Day 20

Today:

    • Machine learning using scikit-learn
    • Object recognition
    • Project ideation and team formation

Todo before we get started:

There are a couple of steps in this process that take a while to run, it will help the flow of class if you get these out of the way while I am showing you stuff on the projector. Please run these commands:

$ cd ~/comprobo2014
$ git pull upstream master
$ cd exercises/object_recognition
$ ./download_caltech_101.sh
$ python get_features.py

Machine learning using scikit-learn

I ask that you follow along with this on the projector (I will not have time to help trouble shoot these install steps if they fail for you during class, I can help after class though if you are interested).

To setup ipython notebook so you can run the exercises run:

$ sudo pip install --upgrade ipython[all]
$ sudo pip install --upgrade tornado
$ sudo pip install --upgrade pyzmq

The relevant ipython notebooks can be downloaded using:

git clone https://github.com/paulruvolo/DataScienceMaterials.git

And the notebooks can be run using (e.g. this is how to run the 1st notebook):

cd DataScienceMaterials/machine_learning_lecture_1
$ ipython notebook Machine\ Learning\ Lecture\ 1.ipynb

Experimenting with Caltech 101

Caltech101 is a commonly used (although now somewhat obsolete, see Caltech256 and Cifar for more modern databases) image recognition database. The database contains images of 101 different object categories. The complete description of the database can be found here. The images tend to be in stereotypical pose and centered in the image. The average image of each of the object classes looks like this:

Today, we will experiment with learning an object detector that will take an image as input and predict which object is present in the image. To get started we will download the database by executing the following commands:

$ cd ~/comprobo2014/exercises/object_recognition/
$ ./download_caltech_101.sh

Model 1:

To get started, we are going to train a very simple model using the color of the image. We will do this by choosing only object categories with at least 50 images. Next, we will read in each image, average the pixels to obtain a 3-d vector, and then use the python library scikit-learn to learn a model to recognize the objects. The program will print out 5 numbers which each represent the accuracy of a particular partition of the inputs into training and test data. Additionally, the script will show the per-class average accuracy.

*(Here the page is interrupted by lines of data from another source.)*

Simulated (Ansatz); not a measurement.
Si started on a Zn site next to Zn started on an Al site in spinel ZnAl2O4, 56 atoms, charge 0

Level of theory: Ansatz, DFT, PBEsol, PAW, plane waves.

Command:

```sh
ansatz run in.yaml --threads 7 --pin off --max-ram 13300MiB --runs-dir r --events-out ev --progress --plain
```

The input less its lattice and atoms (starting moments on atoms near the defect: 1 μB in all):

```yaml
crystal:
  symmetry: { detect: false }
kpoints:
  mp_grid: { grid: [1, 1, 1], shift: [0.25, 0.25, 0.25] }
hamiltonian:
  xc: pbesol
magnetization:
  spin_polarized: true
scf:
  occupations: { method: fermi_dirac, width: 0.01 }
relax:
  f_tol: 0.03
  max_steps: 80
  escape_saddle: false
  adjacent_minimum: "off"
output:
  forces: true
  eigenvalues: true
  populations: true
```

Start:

$ python learn_color_model.py

How did the model do? Any surprises? You may be able to play around with the specific classifier used to and parameter settings to improve the model, but it's really not worth it.

Model 2:

To make things a bit more interesting, we are going to characterize the appearance of objects using SIFT descriptors. To refamiliarize with SIFT descriptors you might want to revisit the following example:

$ cd ~/comprobo2014/exercises/keypoints_and_descriptors
$ python visualize_sift.py

Our algorithm for feature extraction will be to:

    1. Find keypoints in each image
    2. Extract SIFT descriptors (or another descriptor if you prefer)
    3. Average all of the SIFT descriptors found in the image to obtain a 128 dimensional vector to represent each image.

This procedure gives a general picture of the types of pixel gradients we see in the image. For instance, this is the average of all SIFT descriptors for an image of a lamp.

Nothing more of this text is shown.